Prime Minister Justin Trudeau mounted the national apology pulpit again recently by promising that at some point Parliament would express its regret for the Mackenzie King government’s refusal in 1939 to grant asylum to German Jews aboard the MS St. Louis.

The ship, also denied entry by the United States and Cuba, eventually returned to Europe. Ultimately, 254 of the passengers were murdered in Nazi death camps.

Clearly it’s not a shining moment in the history of Canadian humanitarianism.

The apology to the doomed passengers joins a list of Canadian mea culpas that grows ever longer. We have acknowledged the plight of Ukrainians interned as enemy aliens during First World War. We have apologized to Chinese immigrants for an excessively-high entry fee levied between 1885 and 1923. We have apologized to Japanese Canadians for their internment in the Second World War and, of course, most recently, we have apologized to Indigenous students of the Indian Residential Schools system.

The cost of restitution to these groups is in the billions of dollars, and more historically distressed groups are waiting for their turn in the spotlight and a chance for some money in recompense – most notably those children affected by the ’60s Scoop that encouraged adoption of native children by non-Indigenous families.

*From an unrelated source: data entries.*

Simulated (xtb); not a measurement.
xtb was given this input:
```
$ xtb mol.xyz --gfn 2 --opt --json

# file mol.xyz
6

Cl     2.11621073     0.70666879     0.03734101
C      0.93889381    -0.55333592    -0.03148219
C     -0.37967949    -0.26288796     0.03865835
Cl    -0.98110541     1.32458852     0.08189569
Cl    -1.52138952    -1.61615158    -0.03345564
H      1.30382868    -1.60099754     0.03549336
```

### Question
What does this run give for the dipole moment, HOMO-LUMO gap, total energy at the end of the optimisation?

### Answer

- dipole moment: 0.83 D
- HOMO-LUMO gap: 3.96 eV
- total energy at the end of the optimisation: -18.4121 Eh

All this is very well and these actions surely signal Canadian virtue to an admiring world but, really, haven’t we done enough?

Or perhaps it’s time for Canada to face up to another series of much more dire mistakes that our government has made and which have yet to come to public consciousness? Since our current prime minister has not declared a statute of limitations on such apologies, it’s appropriate for a historian to blow the dust off some long-ignored sins.

For example, did you know that Canada was, in part, responsible for the Second World War? Oh yes, indeed. At the end of the First World War, a conflict in which we sacrificed over 60,000 lives, Canada demanded a separate signature on the documents that would establish the conditions of German surrender and set up the post-war world. Though we had entered the war automatically as a part of the British Empire, Canada and the other Dominions insisted on signing the Treaty of Versailles as independent nations.

Therefore, we were party to a settlement that (justly or not) was deeply resented in Germany, which led to the popularity of groups such as Adolf Hitler’s National Socialists and the election of the Nazis in 1933. There’s a direct line between Versailles 1919 and the invasion of Poland 1939 and it’s time we ’fessed up. Apologies may be directed to the 40 million corpses that debacle produced.

We must not also forget that Canada helped the conquests of fascist Italy in the 1930s. Benito Mussolini, the Italian Il Duce, wished to establish an African empire and invaded Ethiopia in 1935. The emperor of that beleaguered country, Haile Selassie, made a stirring appeal to the League of Nations for help. The Canadian representative to the League, to his eternal credit, proposed that an oil, coal and steel embargo be imposed on Italy in order to hamper its war-making capabilities.

Back in Quebec, however, Mussolini was a popular figure and Liberal politicians of that province pressured Prime Minister William Lyon Mackenzie King’s government to repudiate the actions of its League emissary, who was thereupon publicly reprimanded. It was now clear that the League’s guarantees of collective security were worthless and dictators were free to wage war. Apologies may be directed to the hundreds of thousands of Ethiopian dead, many from the use of poison gas.

One more example should suffice.

There’s a long and shabby history of Canadian governmental persecution of various religious groups, particularly the Jehovah’s Witnesses. Among their beliefs are pacifism and a rejection of nationalist symbolism such as saluting the flag or singing God Save the King.

During the First World War, Jehovah’s Witnesses were refused conscientious objector status and many members were beaten or arrested. At times, their radio broadcasts have been suppressed and their literature confiscated.

During the Second World War, when patriotic fervour was at its highest, their children were expelled from schools and many were taken from their parents and placed in foster homes. (At the same moment Jehovah’s Witnesses were being murdered in Nazi concentration camps, where their steadfastness even won the admiration of their jailers.)

Quebec continued the persecution even after the war ended; more than 1,000 were arrested for distributing tracts and their meeting houses were padlocked. Apologies may be made the next time two earnest missionaries with The Watch Tower appear at your door.

It’s the nature of human activity that we all make mistakes and even commit sins. What’s an apology worth when all the victims are long dead and the apologizer had nothing to do with the offence?

When will our national breast-beating end?

Gerry Bowler is a Winnipeg historian and a senior fellow at the Frontier Centre for Public Policy.